Let me tell you about a client who thought she needed to “defend” herself and set the record straight in the email wars between her and her ex. Reems of emails back and forth that went in front of a judge when she attempted to get a protective order. Guess what? The judge could not figure out who the problem litigant was. She had diluted his ridiculous commentary with her own “truthful” commentary. A classic case of she said/he said that only served to confuse the judge and result in no protective order being granted. Costly both financially and emotionally, and unsuccessful because she did not acquire this simple skill.
I cannot emphasize how critical strategic communication is when divorcing a high-conflict personality. Acquiring the skill of strategic communication will keep you safe physically and litigiously. This may be the second most important skill required to navigate a high-conflict divorce. (The first is the skill of hiring the right counsel).
The guiding principles of strategic communication
- only respond to questions about logistics about the children
- wait to calm the f*ck down before you respond
Step away from the attack
It is so tempting to get sucked into the commentary full of personal attacks and false accusations. The human reaction is to defend oneself when under attack. I am suggesting you do the opposite.
The skills required to march in the opposite direction of what your prehistoric brain wants you to do is the difference between amping up the conflict and dialling down the temperature. It is the difference between exposing your kids to a hostile ex on Christmas and them experiencing peace with Dad. Most importantly, it is the difference between tens of thousands in legal fees.
Does this mean acquiesce to unreasonable demands? No. Does this mean walking on eggshells? No. It means highlighting only the specific questions about the children and only answering those in the most succinct, business-like way.

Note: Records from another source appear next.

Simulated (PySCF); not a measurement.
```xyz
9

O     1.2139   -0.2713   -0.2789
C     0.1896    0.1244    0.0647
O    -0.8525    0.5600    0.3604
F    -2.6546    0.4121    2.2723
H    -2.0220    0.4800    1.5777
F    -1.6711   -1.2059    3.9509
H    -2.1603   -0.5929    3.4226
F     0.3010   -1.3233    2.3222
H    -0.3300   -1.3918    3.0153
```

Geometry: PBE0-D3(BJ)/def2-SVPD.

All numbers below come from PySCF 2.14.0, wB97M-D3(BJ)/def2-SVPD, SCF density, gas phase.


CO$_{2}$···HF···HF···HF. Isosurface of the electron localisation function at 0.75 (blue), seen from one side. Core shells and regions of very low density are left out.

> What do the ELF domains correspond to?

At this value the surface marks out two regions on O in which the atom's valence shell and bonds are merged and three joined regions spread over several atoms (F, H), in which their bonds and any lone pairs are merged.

You do not need to correct the false commentary
Defence is the first act of war. The opposite of being defensive is being open to all of it. All of the criticism, accusations, whatever. Bring it. Tell me more. I have no need to try to convince you otherwise. That attitude is MONEY!
Think you need to convince your ex of the truth? Here’s the truth – s/he knows! Your ex already knows the truth but is just playing dirty to keep you spinning. So stop spinning and hone this skill. Sound impossible? It isn’t when you learn how. And it is this precise skill that separates the winners from the losers in divorce.